SMILE, IT’S CONTAGIOUS!
So let’s start with the easy one. The concept of smiles being contagious. Have you ever really noticed this? When you smile at someone else it is almost impossible for them to not smile back. This goes such a long way. Receiving smiles throughout your day can make your day brighter. It can lessen the load you carry and make you feel lighter. Don’t be a skeptic, just try it!
Now, let’s go a little deeper! I want you to think of the last situation that really got under your skin. Can you remember how you handled it? Did you let someone’s reaction escalate your own? How did you react? Did you raise your voice? Think of the last time you started yelling at someone during a heated situation. How did it make you feel? What was the outcome?
PERSONAL EXPERIENCE: THE BEST WAY TO LEARN!
In my young career I reacted to everything. Let’s say I was “passionate”. LOL. I would react to situations not thinking of the outcome or of how my reactions made me look. What, don’t judge! I’m a Scorpio. It took me a little while to get this shit under control!
I always prided myself on seeing things from multiple vantage points. But I can definitely recall many times when a situation got the best of me. As I look to those outcomes, they are never good. I felt like if I was wronged in any way, I needed to make sure they knew I was wronged…meaning they were wrong and I was right. Oh, boy! I had a lot to learn!
Life is a series of lessons and I will never forget the one I got from one of my best bosses. He was calm in all situations. Mr. Cool as a Cucumber! I worked for a young company and every process had to be created from scratch. I am a process person, so I can say, many of the processes created were done so by me. I was also one of the first people to work in our “digital marketing” department. So a lot of what needed to be done had to be built. Well, when you build something, you never want someone else coming in and tearing it down or replacing it. Fast forward to the day they hired a VP of Digital Marketing. I was in my mid-twenties and this guy came in and really shook things up from the get go. He started changing things around and it felt like breaking everything I had built. One day, I sent an email letting him know that I was not happy with X, Y and Z. I cc’d my boss on the email because I really thought he was going to commend me on my tenacity and my “get up and go” mentality.
He shot an email back to just me and all it said was “Making friends?”

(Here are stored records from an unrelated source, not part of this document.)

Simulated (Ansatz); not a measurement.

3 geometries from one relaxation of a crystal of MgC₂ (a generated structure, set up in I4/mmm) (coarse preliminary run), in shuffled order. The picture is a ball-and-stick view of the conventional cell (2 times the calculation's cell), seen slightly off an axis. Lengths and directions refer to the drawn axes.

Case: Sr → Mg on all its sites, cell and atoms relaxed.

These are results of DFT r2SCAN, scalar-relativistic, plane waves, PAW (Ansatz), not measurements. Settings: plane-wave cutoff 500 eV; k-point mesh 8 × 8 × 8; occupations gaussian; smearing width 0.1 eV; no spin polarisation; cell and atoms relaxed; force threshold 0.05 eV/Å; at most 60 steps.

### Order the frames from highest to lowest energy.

There were great lessons in those 2 words. Damn it! I didn’t need one of his Jedi mind trick lessons. (He was so good at that!) I wanted someone to see this guy and all he was breaking. Fast forward 2 years and guess what, “this guy” was my new boss and he and I were great friends. But it came at the expense of me having to dig out of the hole I created for myself. Live and learn! Hey, you have to make mistakes to learn the lessons!
Now, listen, we learn from all situations. And I believe in taking risks and charging forward more than being reserved and playing it safe all of the time. But that being said, this is one lesson that has helped me time and time again. And it is the number one that allowed me to move past my account exec role and into leadership.
When you react to a situation or a person in a way that is counter to who you actually are, you run the risk of now “being the situation”. In most cases, you change the narrative. And many times the situation at hand, the circumstances that led to this outcome are no longer relevant and the only thing being focuses on is how YOU handled the situation. I also call this ammunition. You are giving your opponent ammunition against you and guess what… it becomes a loaded gun!
Is this easy? Hell no! Sometimes the situation is so outlandish and you just want to lash back. It feels so good to defend ourselves and make sure the person knows they are wrong and that you are right. Think about that for a minute. Do you think that if you lash out the actual outcome will be that they know they are wrong and you are right? Nope. Nine times out of ten, that is not what happens.
Live life, make mistakes, fall down, get back up, move forward, repeat!
Take a deep breath and channel the force if you truly think it will help. I think of it as having an out of body experience. I take a deep breath and envision butterflies, a rainbow, glitter and a trickling stream. What? Don’t judge! It helps! And then, I kill them with kindness!